The ratio of Eurozone earnings upgrades relative to downgrades is at its highest level since 2010, with net upgrades still rising, reflecting the best Eurozone earnings season for beats in seven years. Looking ahead, profitability estimates for European corporations have been improving since the summer of 2016 but remain below 50% their peak pre-crisis levels, which suggests there is more room to run.
“Valuations are attractive after years of underperformance,” BlackRock added.
Europe valuations remain attractive relative to historical levels. The MSCI Eurozone is only hovering around the 66th percentile of its historical valuation with forward P/E levels 11% below their 2015 peak. Additionally, Europe is also trading at a 16% discount to the S&P 500 and a 7% discount to the MSCI ACWI when looking at the forward P/E.

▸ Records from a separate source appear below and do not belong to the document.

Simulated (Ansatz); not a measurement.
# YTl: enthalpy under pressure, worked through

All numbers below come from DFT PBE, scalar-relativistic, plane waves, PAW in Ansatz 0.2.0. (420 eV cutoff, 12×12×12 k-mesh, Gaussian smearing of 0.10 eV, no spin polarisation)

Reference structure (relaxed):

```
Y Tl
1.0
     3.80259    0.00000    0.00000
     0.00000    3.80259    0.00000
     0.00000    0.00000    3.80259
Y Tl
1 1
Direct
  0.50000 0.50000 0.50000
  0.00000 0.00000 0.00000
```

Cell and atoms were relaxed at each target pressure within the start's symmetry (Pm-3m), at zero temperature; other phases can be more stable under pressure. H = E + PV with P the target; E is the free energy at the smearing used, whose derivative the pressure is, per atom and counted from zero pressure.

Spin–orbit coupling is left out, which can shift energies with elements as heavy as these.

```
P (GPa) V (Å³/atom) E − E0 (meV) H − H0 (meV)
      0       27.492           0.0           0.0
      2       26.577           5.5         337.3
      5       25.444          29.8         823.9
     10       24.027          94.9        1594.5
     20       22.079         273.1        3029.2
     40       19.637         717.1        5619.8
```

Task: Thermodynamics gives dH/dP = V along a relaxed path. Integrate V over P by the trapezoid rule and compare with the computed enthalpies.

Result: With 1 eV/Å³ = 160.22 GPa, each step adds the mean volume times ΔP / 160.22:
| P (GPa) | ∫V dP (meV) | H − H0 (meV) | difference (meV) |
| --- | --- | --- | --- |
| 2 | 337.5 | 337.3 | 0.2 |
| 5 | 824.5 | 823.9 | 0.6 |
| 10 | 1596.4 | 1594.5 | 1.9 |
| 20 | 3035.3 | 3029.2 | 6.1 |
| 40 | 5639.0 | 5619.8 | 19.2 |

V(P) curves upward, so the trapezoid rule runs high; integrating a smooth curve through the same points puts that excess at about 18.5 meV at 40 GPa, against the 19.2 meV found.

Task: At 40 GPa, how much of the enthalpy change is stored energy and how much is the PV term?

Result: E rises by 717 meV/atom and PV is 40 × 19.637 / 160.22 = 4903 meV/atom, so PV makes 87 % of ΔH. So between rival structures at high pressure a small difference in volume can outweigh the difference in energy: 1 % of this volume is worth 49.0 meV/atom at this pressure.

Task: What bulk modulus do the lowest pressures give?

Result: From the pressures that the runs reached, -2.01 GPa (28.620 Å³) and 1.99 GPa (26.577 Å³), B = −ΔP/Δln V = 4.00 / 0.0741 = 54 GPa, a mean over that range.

ETF investors interested in gaining exposure to Eurozone countries may consider something like the iShares MSCI EMU ETF (NYSEArca:EZU). EZU tracks the MSCI European Monetary Union Index, which is comprised of Euro member states, including France 32.2%, Germany 29.3%, Netherlands 11.0%, Spain 10.7% and Italy 7.2%, among others. Unlike other broad Europe ETFs, EZU does not include exposure to Switzerland or the United Kingdom.